Chennai

Do all the tricks,but don’t get caught

In a battle between the good guys and the bad, Avalon is all about lying and successfully winning three missions

Arjun Sukumaran

CHENNAI: Hidden-role games are all the rage right now; but, as they involve a healthy helping of deception, bluffing, trickery and outright lying, they’re not for everybody. That said, if you and your group are up for it, there are few games out there that can stand alongside the modern classic that is The Resistance: Avalon.
Both the original The Resistance and its rethemed sequel, Avalon, feature the same broad strokes — you and your friends are a group who have to undertake a series of missions/quests. Only a few of you will go on each mission, selected by that round’s leader, and each player on a mission has the opportunity to play a card that ensures that the entire mission fails. If the good guys succeed at three missions, they win; if the traitors in their midst manage to ensure that three missions fail, they win.
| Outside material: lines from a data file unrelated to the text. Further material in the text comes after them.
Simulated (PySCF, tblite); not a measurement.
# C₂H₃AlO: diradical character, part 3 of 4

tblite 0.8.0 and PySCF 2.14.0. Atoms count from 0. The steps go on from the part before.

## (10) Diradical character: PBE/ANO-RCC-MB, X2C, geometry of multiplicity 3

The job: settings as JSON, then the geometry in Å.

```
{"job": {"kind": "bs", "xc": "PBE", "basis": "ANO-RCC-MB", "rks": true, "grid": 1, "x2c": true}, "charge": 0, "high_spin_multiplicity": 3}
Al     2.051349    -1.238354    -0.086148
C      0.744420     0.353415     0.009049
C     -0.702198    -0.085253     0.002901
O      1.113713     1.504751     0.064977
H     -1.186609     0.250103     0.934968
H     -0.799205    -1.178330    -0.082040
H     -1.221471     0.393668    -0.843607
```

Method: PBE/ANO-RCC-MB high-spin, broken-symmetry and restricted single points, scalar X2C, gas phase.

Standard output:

The Resistance had a dystopian futuristic theme, with spies attempting to infiltrate a cell of the resistance; while Avalon made all the players knights of King Arthur, although some were secretly minions of Mordred instead, who wanted to see Camelot burn. Apart from the difference in theme, Avalon adds one significant element that vastly improves upon its predecessor — special abilities. In every game, one of the loyal players will be Merlin and one of the minions will be the Assassin. Merlin gets to know who the bad guys are, and you might think that that gives the good guys a tremendous advantage. The problem is the Assassin, however, who can win the game for his/her side in a last-ditch effort by correctly identifying Merlin at the end of the game (even if the good guys have succeeded at three missions!)

As a loyal servant of Arthur, Avalon is more about deduction and reading your fellow players. As a minion, it’s all about deception — you’re going to have to fail a mission sooner or later, and you have to try to ensure that suspicion falls on anybody else who went on that mission but you. Lie successfully, and you’ll have to make sure your triumph doesn’t show as the rest of the table rounds on your hapless victim. But lie and fail, and that’s when the fox is well and truly in the henhouse. You’ll never convince everybody — Merlin is always watching, remember — but if you manage to sow enough distrust around the table, you can negate that advantage. The sweetest victory I ever had as a traitor was when we managed to convince our fellow knights that Merlin was the evildoer.

That was a beautiful moment; and that, ultimately, is what The Resistance: Avalon is all about. Moments like the time two traitors were sent on a 2-man quest and both of them played Success cards, winning the game for the good guys. Moments like the heated argument over a guy’s loyalty, in which his best friend who’s known him all his life yelled “YOU HAVE AN EVIL FACE!” when plaintively asked why he didn’t trust him. Moments like when a new player who was loyal decided to fail a mission just, and I quote, “to shake things up a little”. All of these actually happened, in some cases years ago, and we’re still laughing about them.
That’s what The Resistance is all about. You’ll get that with the base game, but the Avalon variant adds more complex roles to hide, a little more depth, and as one of my favourite board game sites put it, ‘it’s got bloody Merlin in it’.